Luminova Framework

PHP Luminova: Chained Transformation Processing with Pipeline Class

Last updated: 2025-01-02 11:40:23

The Pipeline class is a simple utility class that allows data to flow through a series of transformations, operations, and error-handling steps.

The Pipeline class provides an easy-to-use, chainable interface for processing data in a pipeline pattern. It supports both synchronous and asynchronous execution for non-blocking tasks, enabling efficient handling of complex workflows. The class is ideal for cases where data needs to be processed in stages, and handles errors gracefully, by continuing or stop the flow based on returned value.


Purpose

The Pipeline processes an initial value through a series of operations or transformations. Each operation is executed in sequence, and the output of one operation becomes the input to the next. This allows for easy chaining of operations. Additionally, the class provides built-in mechanisms to handle errors and control flow, such as stopping the pipeline or returning to a previous valid state.


Features

  • Chainable Operations: You can add multiple operations to the pipeline in sequence using the pipe() method.
  • Error Handling: Errors can be captured using the catch() method, with the ability to control the pipeline's flow after an error (stop or continue).
  • Asynchronous Execution: Supports executing operations in parallel (using PHP Fibers) for better performance in certain cases.
  • Graceful Termination: Provides mechanisms to stop or continue the pipeline based on error conditions or custom logic.
  • Flexible Input: The pipeline can accept any data type (objects, arrays, primitive types) as the initial value and process them accordingly.

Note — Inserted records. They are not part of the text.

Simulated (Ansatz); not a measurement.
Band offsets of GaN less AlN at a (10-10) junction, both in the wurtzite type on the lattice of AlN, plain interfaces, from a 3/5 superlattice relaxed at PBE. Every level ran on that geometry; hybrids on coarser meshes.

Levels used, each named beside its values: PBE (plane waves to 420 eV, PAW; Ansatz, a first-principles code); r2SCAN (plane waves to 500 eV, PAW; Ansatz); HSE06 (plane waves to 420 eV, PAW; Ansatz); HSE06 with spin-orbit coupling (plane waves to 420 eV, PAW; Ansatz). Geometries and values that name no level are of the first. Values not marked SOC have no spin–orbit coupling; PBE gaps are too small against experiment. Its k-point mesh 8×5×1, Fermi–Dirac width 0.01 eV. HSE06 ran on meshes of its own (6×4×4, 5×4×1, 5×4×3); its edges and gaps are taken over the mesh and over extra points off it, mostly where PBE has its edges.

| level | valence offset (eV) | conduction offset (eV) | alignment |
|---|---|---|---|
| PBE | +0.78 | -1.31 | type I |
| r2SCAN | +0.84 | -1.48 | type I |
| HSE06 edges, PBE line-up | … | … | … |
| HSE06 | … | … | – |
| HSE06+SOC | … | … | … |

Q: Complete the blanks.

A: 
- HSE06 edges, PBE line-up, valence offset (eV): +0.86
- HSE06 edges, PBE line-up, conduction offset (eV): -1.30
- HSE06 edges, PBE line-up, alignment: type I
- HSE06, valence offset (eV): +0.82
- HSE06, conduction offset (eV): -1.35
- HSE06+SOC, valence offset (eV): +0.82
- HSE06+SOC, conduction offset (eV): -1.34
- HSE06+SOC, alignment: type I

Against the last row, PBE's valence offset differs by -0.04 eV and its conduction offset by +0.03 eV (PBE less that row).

While a variable-based approach works for simple use cases, the Pipeline class shines in complex, reusable, and error-prone workflows by improving readability, modularity.

When to Use the Pipeline

Use the Pipeline class when:

  1. Complex Workflows: If you have multiple transformations or steps that need clear organization.
  2. Error Handling: When you want a clean way to handle errors across all steps.
  3. Reusability: If the same process needs to be applied in multiple places.
  4. Asynchronous Tasks: For non-blocking or background tasks.
  5. Dynamic Pipelines: When steps may be conditionally added or configured at runtime.

When Not to Use the Pipeline

  1. Simple Transformations: For 2-3 straightforward operations, variables are sufficient.
  2. Performance-Critical Code: While the Pipeline class is efficient, the overhead of function calls and dynamic state management might not be ideal in highly performance-sensitive scenarios.

Usage Examples

Basic Pipeline Implementation

This example demonstrates how to start a new pipeline with an initial value and apply a series of transformations.

$result = Pipeline::chain(10)
   ->pipe(fn($x) => $x + 5)  // Add 5
   ->pipe(fn($x) => $x * 2)  // Multiply by 2
   ->getResult();

echo $result;  // Output: 30

Process an Array

In this example, the pipeline processes an array by applying a series of transformations, such as filtering, mapping, and reducing.

$result = Pipeline::chain([1, 2, 3, 4, 5, 6])
   ->pipe(function(array $arr): array {
      // Filter even numbers
      return array_filter($arr, fn($x) => $x % 2 === 0);
   })
   ->pipe(function(array $arr): array {
      // Multiply each number by 10
      return array_map(fn($x) => $x * 10, $arr);
   })
   ->pipe(function(array $arr): int {
      // Sum all the numbers
      return array_sum($arr);
   })
   ->getResult();

echo $result; // Output: 120 (because (2*10) + (4*10) + (6*10) = 120)

String Manipulation Pipeline

In this example, we manipulate a string by applying multiple transformations, including capitalizing the first letter, appending text, and wrapping the result in HTML tags.

$result = Pipeline::chain('hello')
   ->pipe(fn($x) => ucfirst($x))  // Capitalize first letter
   ->pipe(fn($x) => $x . ' World')  // Append " World"
   ->pipe(fn($x) => '<p>' . trim($x) . '!</p>')  // Trim whitespace and wrap in paragraph tags
   ->getResult();

echo $result;  // Output: <p>Hello World!</p>

Error Handling

This example catches an exception and stops the pipeline.

$result = Pipeline::chain(random_int(1, 10))
   ->catch(function(\Throwable $e, int $result): mixed {
      echo "Error occurred: {$e->getMessage()} with last valid value {$result}";
      return Pipeline::STOP;  // Stop the pipeline execution
   })
   ->pipe(function(int $x): int {
      if ($x > 5) {
         return $x + 1;
      }

      throw new \Error("{$x} must be greater than 5");
   })
   ->getResult();

echo $result;

Error Handling With Last Valid Result

In this example, the catch() method is used to manage exceptions, allowing the pipeline to either continue with the last valid result, continue with new result value or stop execution. You can explicitly return Pipeline::LAST_STATE or $result to use the last valid result from the pipeline execution.

$result = Pipeline::chain(random_int(1, 10))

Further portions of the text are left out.